Corporate Warriors: The Rise of the Privatized Military Industry
By P. W. Singer

This book is a well written and extensively researched study into the current growth of corporate involvement in the realm of modern warfare. The idea of private military forces and support infrastructure is nothing new but in today’s global climate it is a very dangerous prospect. I read this book about a year ago and have since given it away so my memory may be slightly blurry but I plan to read it again and recommend that everyone else does the same. The book covers a topic very relevant to the post cold war era of global unrest. A good example of the recent growth of the Privatized Military Industry (PMI’s) is Gulf war I and II. In the Iraq war I, one in ten personnel on the ground was not a member of a state military but a private contractor, and in Iraq war II the situation reversed and 9 of 10 personnel on the ground is a private contractor (their deaths are not reported and this greatly increases the casualty count). This trend is growing and there are very few if any restrictions on a national or international level. As the author presents his study he is very careful to not pass judgment on the idea of these PMI’s but points out several examples of the benefits and potential dangers of these corporations. Considering that these groups supply everything from Special Forces operatives to reconstruction expertise it is not hard to see the potential dangers involved.

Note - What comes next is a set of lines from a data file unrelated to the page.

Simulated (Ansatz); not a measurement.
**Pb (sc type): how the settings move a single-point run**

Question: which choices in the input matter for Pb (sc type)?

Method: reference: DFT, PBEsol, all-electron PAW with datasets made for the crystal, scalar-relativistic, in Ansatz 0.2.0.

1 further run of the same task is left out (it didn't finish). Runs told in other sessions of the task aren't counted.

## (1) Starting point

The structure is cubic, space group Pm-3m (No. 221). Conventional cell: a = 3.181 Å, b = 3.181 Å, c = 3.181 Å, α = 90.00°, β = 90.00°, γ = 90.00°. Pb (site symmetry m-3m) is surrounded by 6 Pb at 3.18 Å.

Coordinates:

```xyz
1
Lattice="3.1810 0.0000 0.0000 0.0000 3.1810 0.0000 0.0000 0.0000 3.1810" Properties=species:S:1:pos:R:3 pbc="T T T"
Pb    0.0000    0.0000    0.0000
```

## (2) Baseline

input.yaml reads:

There are now companies that cover every part of war you can conceive of from actual troops (training personnel to special ops teams), equipment (tanks, helicopters, fighter jets etc), information (satellite imagery and intelligence), reconstruction, to behind the lines support (food, fuel, general infrastructure). These companies supply everyone from the US and UK state militaries to the most brutal of dictators and are only limited by the morals of the board of directors. As you can see there is a great potential for abuse if left to grow on its own. In this age of high tech warfare it is reasonable to expect that the farming out of specialized tasks is in the best interests of everyone but it is a market that must be at the very least given some very basic limitations towards their activities. These companies have done great good from the building of refugee camps faster than anyone else could have, to training the victims of the genocide in Bosnia (I don’t remember which group involved in this situation) to fight back and they ended up defending themselves and securing their freedom. At the same time some employees of a contractor in Bosnia were found to be running drugs, guns and sex slaves and another filmed himself raping two minors. Here is one of the scary parts because the country technically didn’t exist therefore, no laws, they were not soldiers, so no military court and they were out of U.S. jurisdiction, so no prosecution, they just got a transfer within the company (the two women who reported them got fired). Another example of abuse is the U.S. Congress has limited how many U.S. soldiers are allowed to operate in Columbia, so the CIA, DEA, Pentagon etc. just hired private soldiers to go in. This allowed them to stick to the letter of the law, but essential run a blacked out private war in a foreign country. You may have heard about a missionary family’s plane being shot down a few years ago by a CIA anti-drug fighter plane, actually it was a company called AirScan hired by the CIA.

Sorry this is more of a summary than a review but the book was a well written analysis of an industry that has the power to literally redraw the map of the world. The book was a little long but very comprehensive and the author does a good job of showing the pros and cons of an issue just behind the front pages of conflicts around the world.